One thing really struck me with the Inauguration of President Donald Trump, was the difference between himself and President Barak Obama.
Barak Obama’s final speech as president was one that could have been summed up by one word “HOPE” -in fact “HOPE” has characterised both his presidency and him as a person, his autobiography was called “The Audacity of HOPE”.
Yet much of Donald’s Trump’s campaign was summed up by one word “FEAR”.
Former Bristol MP -Tony Benn- said: “Hope is the fuel of progress and fear is the prison you put yourself”.
A similar sentiment from the film Shawshank Redemption “Fear hold you prisoner, but Hope can set you free”.
As I thought of this image it made me realise that the toughest prisons aren’t those with bricks or bars but the icy strongholds in peoples’ hearts and minds.
This prison though is one that many can be swept into, we have all been in meetings when a fear-monger has turned the mood of a room or a decision of a meeting; yet too the reverse can happen, people can be liberated by the freedom that Hope brings, a person of hope-filled faith can inspire people to stand and to step out.
A poem about Hope : – “Rosa (Parks) sat, so that Martin (Luther King Jr) could walk, Martin walked, so that Barak (Obama) could stand, Barak stood so all our children could fly”. Hope is aspirational. Hope re-writes a new future, where-as fear if often a pessimistic self-fulfilling prophecy.

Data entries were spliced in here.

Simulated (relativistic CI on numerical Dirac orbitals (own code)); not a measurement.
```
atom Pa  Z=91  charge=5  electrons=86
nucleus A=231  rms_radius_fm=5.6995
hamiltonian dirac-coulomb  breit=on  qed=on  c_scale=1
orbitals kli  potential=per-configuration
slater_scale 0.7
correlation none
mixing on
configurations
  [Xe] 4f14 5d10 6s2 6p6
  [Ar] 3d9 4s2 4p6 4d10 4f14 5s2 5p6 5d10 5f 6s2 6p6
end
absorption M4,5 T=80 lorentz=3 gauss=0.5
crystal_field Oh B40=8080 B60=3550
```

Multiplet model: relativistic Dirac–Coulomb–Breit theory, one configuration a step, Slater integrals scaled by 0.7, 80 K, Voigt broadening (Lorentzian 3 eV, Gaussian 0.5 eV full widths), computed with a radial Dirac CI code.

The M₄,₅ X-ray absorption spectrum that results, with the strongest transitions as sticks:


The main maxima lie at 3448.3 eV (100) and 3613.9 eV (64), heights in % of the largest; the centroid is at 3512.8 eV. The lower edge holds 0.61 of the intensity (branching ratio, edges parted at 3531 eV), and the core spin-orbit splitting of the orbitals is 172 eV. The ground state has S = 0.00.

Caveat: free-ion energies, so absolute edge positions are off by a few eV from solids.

As I thought about my life, I asked myself the question, “is my life ruled by Hope or Fear?”
I want it to be ruled by Hope, yet sadly more often than I want I am ruled by fear.
“It is so easy to break down and destroy, but heroes are the ones who make peace and build” said former South African President Nelson Mandela.
The fictional President Matt Santos from the West Wing said “It is easier to throw stones at a house than to try and build one”.
Fear paralyses and keeps people rooted to the spot like a rabbit caught in the car headlights.
Fear builds walls.
Hope builds bridges.
Hope causes us to lay down our weapons, whereas Fear causes us to blame, lash out and pick up our weapons.
For the Christian Hope is not a “wishful thinking naïve aspiration that somehow everything is going to be alright in the end”, no we have a “hope that does not disappoint us”, “our hope is in the Lord who made heaven and earth” -it is a hope that “moths and rust cannot destroy” but rather is based not on a vague idea or concept but on a person, Jesus Christ, described by Peter as our “Living Hope” -our hope is in the resurrected and victorious son of God.
Our hope is that the God “who began a good work will see it through to completion”.
Our hope is that “he that is within us is greater than he that is in the world”.
Our hope is in Christ who said “I will build my Church and the gates of hell will not prevail against them”.
Yet how do we be people filled with Hope and not Fear?
Often we start full of hope, but the stress, strains and pains of the world can often leave us feeling jaded, cynical, deafest, we too often let hope slip away, evaporate, and fear creep in and slowly take root, and become a spiritual stronghold.
We often don’t talk about being controlled by fear, but rather we use expressions like being “pragmatic” or “realistic” or “worldly wise” -often we allow ourselves to be often somewhat superior and patronising to those pursuing a message of hope, painting them as naïve and dismissing their view as “youthful enthusiasm”.
So, how do we keep Hope alive within us?
Prayer is the antidote to defeatism, as our focus leaves the size of our problem and places our viewpoint on the size of our God.
Interestingly those who are most vocally defeatist/negative are also those who attend prayer meetings the least, I do believe that this is not a coincidence.
So, let us be Obama’s not Trump’s, people of Hope, not people of Fear.
And I’ll close with a prayer Paul wrote to the Christians in Rome:
May the God of hope fill you with all joy and peace as you trust in him, so that you may overflow with hope by the power of the Holy Spirit. Amen.